Colorforms
When you look back at your childhood can you think of a time when you would get completely engrossed in doing something which you can now see is related to your career?
Like how your best friend’s bossy older sister would round up all the younger kids and make them sit still and listen while she wrote on a chalkboard and handed out assignments, and sure enough she eventually grew up to become a school teacher.
In the 60s and 70s, when we were little kids, my brother and I used to fly to Kansas in the summertime to visit our extended family in Dodge City. (Shocking to think of it now, but we flew all by ourselves with only one busy stewardess assigned to keep half an eye on us.) Since this was looooong before the age of laptop computers and electronic games, in order to keep us busy during the flight, the stewardess would give us a variety of books and small toys. By far my absolute favorite was the box of Colorforms. I can still remember sitting there with my tray table down peeling and sticking the thin, pliable vinyl shapes into different configurations of patterns, animals and people. I’m quite sure this alone kept me busy for the majority of the flight (I should probably also mention I was a really well-behaved kid). Those Colorforms would stay with me throughout the weeks we spent in Kansas and then make the flight back home when the trip was over.
Design is really about organizing information and I do think this was my first taste of organizing shapes and colors and looking at different ways to make them visually pleasing and recognizable. Surely it was the budding of my love for logo design and branding!

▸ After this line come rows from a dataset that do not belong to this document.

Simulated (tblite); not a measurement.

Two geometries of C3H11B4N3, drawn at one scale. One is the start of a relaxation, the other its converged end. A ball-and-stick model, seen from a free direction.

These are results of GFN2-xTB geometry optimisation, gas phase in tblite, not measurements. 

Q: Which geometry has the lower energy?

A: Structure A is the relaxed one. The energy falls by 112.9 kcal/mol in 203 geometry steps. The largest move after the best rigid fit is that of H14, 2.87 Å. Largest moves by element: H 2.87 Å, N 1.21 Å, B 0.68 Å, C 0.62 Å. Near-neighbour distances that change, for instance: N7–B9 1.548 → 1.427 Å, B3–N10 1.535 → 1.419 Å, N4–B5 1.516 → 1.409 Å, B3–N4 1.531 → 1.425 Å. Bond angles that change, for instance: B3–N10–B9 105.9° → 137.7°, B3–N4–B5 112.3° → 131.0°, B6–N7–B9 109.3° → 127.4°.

I was super excited to find out something recently that I didn't know. Interestingly, Paul Rand, the father of graphic design and someone I greatly admire, was commissioned to create the original Colorforms logo, which is still in use today. He also gave his input on the creation of a “signature set” of Colorforms. A man after my own heart!
In later years I bought Colorforms for my kids but I’m not sure they ever felt the way I did. These days I have a 2 year old grandson. While I will leave it to him to follow his heart to find what interests and excites him, it surely can’t hurt to keep a box or two of Colorforms on hand for a rainy day… or a long trip. 😬
Can you think of something that you do today that has deep roots in an activity you did as a child? I’d love to hear about it!